Before we observe the Lord’s Supper, let me quickly share from 2 passages. The first passage is Exodus 12:33-34.
Exodus 12
33 Now the Egyptians pressured the people in order to send them quickly out of the country, for they said, “We’re all going to die!” 34 So the people took their dough before it was leavened, with their kneading bowls wrapped up in their clothes on their shoulders.
The context here is when the Israelites were slaves in Egypt. And so God calls Moses to go to Pharaoh and demand the release of his people from slavery. Moses goes and asks for their release and Pharaoh refuses. And this goes back and forth 10 times. Each time Pharaoh refuses, God sends a plague. So this passage that I just read is right after the 10th plague when the Lord killed the firstborn in every household in Egypt. And so Pharaoh finally relents and the Egyptians beg the Israelites to leave. Because obviously they didn’t want anymore damage to be done to them. The Egyptians felt such urgency to get rid of the Israelites that it says that they were “pressured” to leave quickly.

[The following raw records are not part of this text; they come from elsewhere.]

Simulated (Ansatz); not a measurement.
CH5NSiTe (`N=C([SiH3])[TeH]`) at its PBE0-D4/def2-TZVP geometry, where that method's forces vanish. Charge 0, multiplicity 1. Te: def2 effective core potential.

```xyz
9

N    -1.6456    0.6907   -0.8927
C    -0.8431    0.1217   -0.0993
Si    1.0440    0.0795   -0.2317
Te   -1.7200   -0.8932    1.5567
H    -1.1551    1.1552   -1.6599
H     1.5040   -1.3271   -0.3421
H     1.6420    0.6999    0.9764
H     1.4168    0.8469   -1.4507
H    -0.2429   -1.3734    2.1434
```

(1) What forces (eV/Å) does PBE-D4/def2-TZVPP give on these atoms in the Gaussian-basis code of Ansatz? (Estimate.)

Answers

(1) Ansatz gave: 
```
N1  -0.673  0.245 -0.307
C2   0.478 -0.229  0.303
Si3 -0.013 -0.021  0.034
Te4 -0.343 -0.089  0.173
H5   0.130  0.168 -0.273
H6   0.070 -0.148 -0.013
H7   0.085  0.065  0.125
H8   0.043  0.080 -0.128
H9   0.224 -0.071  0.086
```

This departure from Egypt was not something carefully planned over several weeks or several days. It’s like, you got to leave now. So their departure from Egypt was done in haste. It was so hasty that they didn’t even have the time to finish baking the bread. They took the dough before it was leavened. Leaven is the yeast that is added to make the dough rise while it is baking. So this dough without leaven was taken because everyone was in such a rush to get out of Egypt.
Listen to what Paul says in 1 Cor 5:6-8 when remembering back to this hasty departure.
1 Cor 5
6 Your boasting is not good. Don’t you know that a little yeast permeates the whole batch of dough? 7 • Clean out the old yeast so that you may be a new batch. You are indeed unleavened, for Christ our • Passover has been sacrificed. 8 Therefore, let us observe the feast, not with old yeast or with the yeast of malice and evil but with the unleavened bread of sincerity and truth.
Paul says, the whole reason why we eat unleavened bread, or matzo, during the Lord’s Supper is to relive the first Exodus experience when the Israelites left their bondage in Egypt in such a hasty manner. In the same way that the Israelites left at a moment’s notice, in such a rush, when we first were saved by Jesus, didn’t we have the same haste to leave our old life? We wanted no part of our old life with our idols and sinful habits and darkness. We wanted to be in the light. We wanted to follow Jesus and we were saved in an instant. We left our old lives in haste. In a moment, everything was changed.
Every time we partake in the Lord’s Supper, we are participating in the first Exodus when the Israelites left Egypt, the place of slavery, in haste and they carried with them bread without leaven. Likewise, we, as the new creation are like a new batch of dough without yeast. We are pure. There is no leaven or no sin in us. How did we get this way? Because of Jesus, who died on our sin, all the leaven–the malice, the evil–has been removed and now we walk in sincerity and truth.